In a season that’ll likely be remembered by back-breaking mistakes and the team’s inability to play consistently, the Irish’s domination of Maryland was satisfying in that they finally got a complete performance by all three facets of the football team.

“It was a total team effort today,” Kelly said. “If you look at it, our special teams — David Ruffer had a 52-yard field goal, Ben Turk punted the ball very, very well. Defensively we scored. Offensively we were able to play fast at times, which is a sign of a growing offense. So when we look at it, a very good victory for our football team.”

It was a breakthrough performance for the Irish specialists, with Ruffer breaking out of a season-long funk with a career long 52-yard field goal, a beautiful draw that hooked perfectly between the uprights. Turk ripped his season long punt — a 58-yard moon ball — and pinned the Terrapins inside their ten yard line twice.

Kelly was happy with his team’s performance and very happy that a solid week of preparation resulted in a victory.

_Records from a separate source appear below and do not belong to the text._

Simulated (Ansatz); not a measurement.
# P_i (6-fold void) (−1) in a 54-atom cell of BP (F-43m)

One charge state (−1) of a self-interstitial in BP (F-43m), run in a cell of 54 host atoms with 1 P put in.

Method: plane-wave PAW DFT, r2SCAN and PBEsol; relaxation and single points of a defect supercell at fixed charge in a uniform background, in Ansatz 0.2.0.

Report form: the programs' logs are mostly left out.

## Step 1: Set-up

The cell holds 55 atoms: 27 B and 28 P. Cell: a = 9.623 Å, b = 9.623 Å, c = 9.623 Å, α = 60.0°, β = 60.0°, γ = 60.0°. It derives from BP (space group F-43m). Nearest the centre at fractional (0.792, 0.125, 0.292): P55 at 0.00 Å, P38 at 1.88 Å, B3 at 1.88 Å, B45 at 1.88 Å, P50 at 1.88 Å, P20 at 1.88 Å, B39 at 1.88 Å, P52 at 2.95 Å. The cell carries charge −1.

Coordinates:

“Our players truly understand how to win football games now, and it starts with our preparation during the week,” Kelly said. “They know that they have to be able to bring all three phases. We look to repeat that next week, and that’s the challenge to our football team.”


Robby Toma is playing his way into the slot receiver role.

The Irish were without slot receiver Theo Riddick, who missed Saturday night’s game with a pulled hamstring. But with Riddick missing, the Irish might have found their starting slot receiver: A pineapple-sized Hawaiian named Robby Toma.

Starting in Riddick’s place, Toma had seven catches for 74 yards, making highlight reel catches and infusing a true third receiving weapon to team with wide receiver Michael Floyd and tight end Tyler Eifert.

“He really adds a dimension to our offense,” Kelly said of Toma. “You saw that tonight, especially in the quick game stuff. He’s very good with the ball in his hands, run after catch, just a smart receiver. He’s a really good football player.”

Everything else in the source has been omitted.